Report: A Roadmap to Fossil-Free Homes

Newly published research shows the power of local building electrification policies, and outlines where they could have the greatest impact

Since Berkeley, California passed the first municipal ordinance requiring new construction to be all-electric in 2019, building electrification policies have become one of the most popular, important, and in some cases controversial steps local governments can take to protect climate, public health, and safety. With support from local advocates, there is a growing movement of cities, counties, and now states across the U.S. passing and pursuing building electrification policies. This momentum is catching in on – with similar efforts internationally gaining steam as well. These policies help communities achieve their climate goals and also protect their health and safety as new evidence comes forward on the impact of appliances like gas stoves on children’s health.

This report (a project by Lead Locally, Research Group, and SAFE Cities) explores the projected emissions impact of policies that limit gas hookups in new residential buildings at the county level across the country. Our findings show that targeted building electrification measures in specific metropolitan areas can have a large impact on reducing emissions from the nation’s future housing stock, and that most of the counties apprising these areas have a majority of residents who expect their local leaders to take more action on climate.
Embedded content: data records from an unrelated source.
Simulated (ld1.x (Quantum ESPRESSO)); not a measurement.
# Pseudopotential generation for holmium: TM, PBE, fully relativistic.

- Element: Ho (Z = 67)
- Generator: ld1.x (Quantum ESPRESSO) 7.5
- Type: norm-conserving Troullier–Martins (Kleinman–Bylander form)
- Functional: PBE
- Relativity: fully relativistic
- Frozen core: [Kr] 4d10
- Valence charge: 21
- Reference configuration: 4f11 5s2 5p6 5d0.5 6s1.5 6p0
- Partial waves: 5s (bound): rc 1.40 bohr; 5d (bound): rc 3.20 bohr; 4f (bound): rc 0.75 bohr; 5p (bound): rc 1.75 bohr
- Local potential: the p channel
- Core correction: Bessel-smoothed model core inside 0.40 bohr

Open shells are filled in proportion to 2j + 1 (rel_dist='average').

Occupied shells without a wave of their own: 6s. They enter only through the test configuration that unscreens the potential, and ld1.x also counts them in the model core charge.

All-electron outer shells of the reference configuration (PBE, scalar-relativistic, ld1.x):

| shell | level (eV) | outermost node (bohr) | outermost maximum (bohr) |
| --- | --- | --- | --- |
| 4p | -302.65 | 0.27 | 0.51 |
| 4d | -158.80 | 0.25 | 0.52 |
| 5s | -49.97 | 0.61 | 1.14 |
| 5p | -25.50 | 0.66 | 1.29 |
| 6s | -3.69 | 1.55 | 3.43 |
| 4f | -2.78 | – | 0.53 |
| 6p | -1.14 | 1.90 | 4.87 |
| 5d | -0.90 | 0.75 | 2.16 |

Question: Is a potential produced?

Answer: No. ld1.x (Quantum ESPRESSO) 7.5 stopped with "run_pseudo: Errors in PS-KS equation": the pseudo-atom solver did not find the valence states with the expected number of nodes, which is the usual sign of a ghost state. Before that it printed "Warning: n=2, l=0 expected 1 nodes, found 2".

Here are a few of our top findings:

  1. The impact of new construction going all-electric is significant: Passing policies requiring electrification on all new residential construction nationally would eliminate almost 140 million metric tons of CO2 between 2023 and 2030. That’s the equivalent of stopping more than 156 billion pounds of coal from being burned or the equivalent of negating the emissions that 37.5 U.S. coal plants generate in a single year.
  2. Local building electrification policies in strategic areas can make an outsized difference: Due to the clustered nature of our cities and surrounding suburbs, a relatively small number of policies in specific regions would have an outsized impact on emission reductions. Remarkably, more than half (52%) of gas emissions from residential buildings constructed between 2023 and 2030 could be eliminated by passing policies in just 63 metropolitan areas and their surrounding counties. Narrowing further, twelve metropolitan areas will account for over 30% of estimated cumulative CO2 emissions and new housing stock between 2023 to 2030. Finally, just 14 states contain over 70% of projected emissions from new construction between 2023-2030.
  3. Time is of the essence —for climate, health, safety, and budgets: Every new building that is constructed with gas hook ups locks in cumulative fossil fuel emissions and health risks for years to come, until a costly retrofit can be done to make it all-electric.
  4. Residents in the counties we’ve identified want to see action from their local officials on climate: In nearly all target counties, a majority of residents have prioritized climate change as an urgent issue and expressed a desire for their local elected officials to do more to address global warming. Local elected officials should prioritize passing building electrification policies.
  5. Cities and counties in states that have preempted local authority over gas must take action: To date, nearly half of U.S. states have passed preemption laws which make it difficult or outright impossible for local jurisdictions to pass policies limiting gas hook ups in new construction. Concerningly, we found that many of the 63 metropolitan areas fall in preemption states, including 14 of the top 20. While lobbying of state governments by the gas industry severely curtails what communities can do to decarbonize their buildings, the projection of future emissions makes it clear that local policymakers in those states must still take action. In this report, we outline several alternative pathways that local governments in preemption states can explore to reduce emissions from their community’s buildings — while ultimately aiming to roll back those preemption laws.
  6. Policies targeting new construction alone aren’t sufficient: It’s clear that emissions from existing residential properties constitute a much larger share of building emissions than new construction. To adequately address this, we need to pass policies that help retrofit existing structures while also changing the way we build new housing. Money from the Inflation Reduction Act of 2022 will make this easier than it’s ever been, and local governments have a vital role to play connecting homeowners, developers, landlords, and property managers with these funds.

Taken together, these findings outline a clear path forward for local elected officials and activists who want to take action to protect their communities and the climate from fossil fuel pollution in buildings. The journey to carbon-free buildings may be difficult — but smart, targeted, and creative actions at the local level can make our path significantly easier.